It seems you already sent me the links answering this, the first time. Don't know how I missed them, sorry!

I just noticed this: https://github.com/google/highway

Perhaps my main concern about SIMDe is that I'd prefer "Width-agnostic" SIMD. (And runtime dispatch.)

Have a nice day,

Martin

Michael Crusoe

unread,

Feb 12, 2020, 7:55:51 AM2/12/20

to Frith, Martin, last-align, Evan Nemerson

On Wed, Feb 12, 2020, 03:02 Frith, Martin <mcf...@edu.k.u-tokyo.ac.jp> wrote:

Thank you both for the explanations!

You are very welcome! I'll let Evan respond to most of your questions.
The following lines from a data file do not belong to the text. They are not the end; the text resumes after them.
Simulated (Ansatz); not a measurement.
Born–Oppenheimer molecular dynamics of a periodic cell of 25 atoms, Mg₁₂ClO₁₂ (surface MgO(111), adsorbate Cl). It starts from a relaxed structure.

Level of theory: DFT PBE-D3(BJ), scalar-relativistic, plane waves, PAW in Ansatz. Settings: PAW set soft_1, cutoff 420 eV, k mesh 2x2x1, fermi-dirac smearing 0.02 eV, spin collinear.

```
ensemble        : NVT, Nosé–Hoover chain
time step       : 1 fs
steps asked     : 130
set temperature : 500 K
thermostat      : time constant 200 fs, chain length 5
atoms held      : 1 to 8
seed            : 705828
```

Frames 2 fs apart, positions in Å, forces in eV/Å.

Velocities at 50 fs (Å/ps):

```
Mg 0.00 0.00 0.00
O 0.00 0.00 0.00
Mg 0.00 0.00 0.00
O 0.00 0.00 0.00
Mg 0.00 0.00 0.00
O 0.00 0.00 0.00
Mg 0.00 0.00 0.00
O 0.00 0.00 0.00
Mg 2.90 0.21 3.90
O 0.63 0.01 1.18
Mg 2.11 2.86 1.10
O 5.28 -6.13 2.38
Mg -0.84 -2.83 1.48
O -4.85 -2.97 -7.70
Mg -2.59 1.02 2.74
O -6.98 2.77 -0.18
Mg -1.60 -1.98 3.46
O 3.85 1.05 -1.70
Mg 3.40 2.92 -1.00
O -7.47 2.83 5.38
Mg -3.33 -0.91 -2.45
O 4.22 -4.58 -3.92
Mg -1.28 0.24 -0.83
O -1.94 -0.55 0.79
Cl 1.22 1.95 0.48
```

> > I don't fully understand your makefile changes
It seems you already sent me the links answering this, the first time. Don't know how I missed them, sorry!

No worries, there was a lot going on in my first email!

I just noticed this: https://github.com/google/highway
Perhaps my main concern about SIMDe is that I'd prefer "Width-agnostic" SIMD. (And runtime dispatch.)

Neat project. For Debian we must still support running on SSE2-only on x86-64 and without any SIMD whatsoever on i686. That project seems to require that x86(-64) CPUs support at least SSE4.

So whatever route you choose, as long as I can still run using the above restrictions (and ideally on arm64 and riscv64) then I'm happy with that.

As for runtime dispatch, that is hard to provide in a library as ideally the dispatch would happen much higher up in the call stack, so that there is little to no overhead. If there is anything SIMDe can do to assist, I'm sure we'd be happy to hear about it.

Evan Nemerson

unread,

Feb 12, 2020, 2:07:24 PM2/12/20

to Frith, Martin, Michael Crusoe, last-align

On Wed, 2020-02-12 at 11:01 +0900, Frith, Martin wrote:

Thank you both for the explanations!

> The most likely explanation is that you have a bottleneck somewhere so you can't run the 256-bit vectors at full speed. Based on that 5% figure there is a good chance that your 128-bit version isn't really running full speed, either. Have you tried looking for stalls?

This seems the most important thing for me. I don't really know what a "stall" is, or how to look for one. I'd be grateful for any advice.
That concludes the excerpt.